11

We have a file in S3 that is loaded in to Redshift via the COPY command. The import is failing because a VARCHAR(20) value contains an Ä which is being translated into .. during the copy command and is now too long for the 20 characters.

I have verified that the data is correct in S3, but the COPY command does not understand the UTF-8 characters during import. Has anyone found a solution for this?

Elliot Chance
  • 5,526
  • 10
  • 49
  • 80

5 Answers5

16

tl;dr

the byte length for your varchar column just needs to be larger.

Detail

Multi-byte characters (UTF-8) are supported in the varchar data type, however the length that is provided is in bytes, NOT characters.

AWS documentation for Multibyte Character Load Errors states the following:

VARCHAR columns accept multibyte UTF-8 characters, to a maximum of four bytes.

Therefore if you want the character Ä to be allowed, then you need to allow 2 bytes for this character, instead of 1 byte.

AWS documentation for VARCHAR or CHARACTER VARYING states the following:

... so a VARCHAR(120) column consists of a maximum of 120 single-byte characters, 60 two-byte characters, 40 three-byte characters, or 30 four-byte characters.
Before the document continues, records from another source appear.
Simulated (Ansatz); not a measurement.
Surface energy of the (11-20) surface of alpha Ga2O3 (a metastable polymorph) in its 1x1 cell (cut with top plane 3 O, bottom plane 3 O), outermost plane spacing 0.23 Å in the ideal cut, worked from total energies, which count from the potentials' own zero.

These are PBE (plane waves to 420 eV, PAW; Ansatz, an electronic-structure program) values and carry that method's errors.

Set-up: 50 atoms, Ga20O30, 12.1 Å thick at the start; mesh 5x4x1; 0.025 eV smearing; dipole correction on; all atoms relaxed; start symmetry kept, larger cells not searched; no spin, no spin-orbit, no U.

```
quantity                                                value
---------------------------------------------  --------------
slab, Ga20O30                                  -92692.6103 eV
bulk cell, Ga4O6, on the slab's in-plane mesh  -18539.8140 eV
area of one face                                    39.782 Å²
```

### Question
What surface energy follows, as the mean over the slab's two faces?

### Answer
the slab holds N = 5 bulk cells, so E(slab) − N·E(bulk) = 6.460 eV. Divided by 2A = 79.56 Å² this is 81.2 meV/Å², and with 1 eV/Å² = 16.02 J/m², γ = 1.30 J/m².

For a list of UTF-8 characters and their byte lengths, this is a good reference: Complete Character List for UTF-8

Detailed information for the Unicode Character 'LATIN CAPITAL LETTER A WITH DIAERESIS' (U+00C4) can be found here.

Community
  • 1
  • 1
Adrian Torrie
  • 2,795
  • 3
  • 40
  • 61
1

Please check below link

http://docs.aws.amazon.com/redshift/latest/dg/multi-byte-character-load-errors.html

You should use ACCEPTINVCHARS in you copy command. Details here

http://docs.aws.amazon.com/redshift/latest/dg/r_COPY.html#acceptinvchars

Sandesh Deshmane
  • 2,247
  • 1
  • 22
  • 25
0

I have a similar experience which some only characters like Ä were not copied correctly when loading mysqldump data into our Redshift cluster. It was because the encoding of mysqldump was latin1 which is the default character set of mysql. It's better to check the character encoding of the files for COPY first. If the encoding of your files are not UTF-8, you have to encode your files.

Masashi M
  • 2,679
  • 21
  • 22
0

Using "ACCEPTINVCHARS ESCAPE" in the copy command solved the issue for us with minor data alteration.

Sailendra Pinupolu
  • 1,038
  • 1
  • 10
  • 8
0

You need to increase the size of your varchar column. Check the stl_load_errors table, see what is the actual field value length for the failed rows and accordingly increase the size. EDIT: Just realized this is a very old post, anyways if someone need it..

SwapSays
  • 407
  • 7
  • 18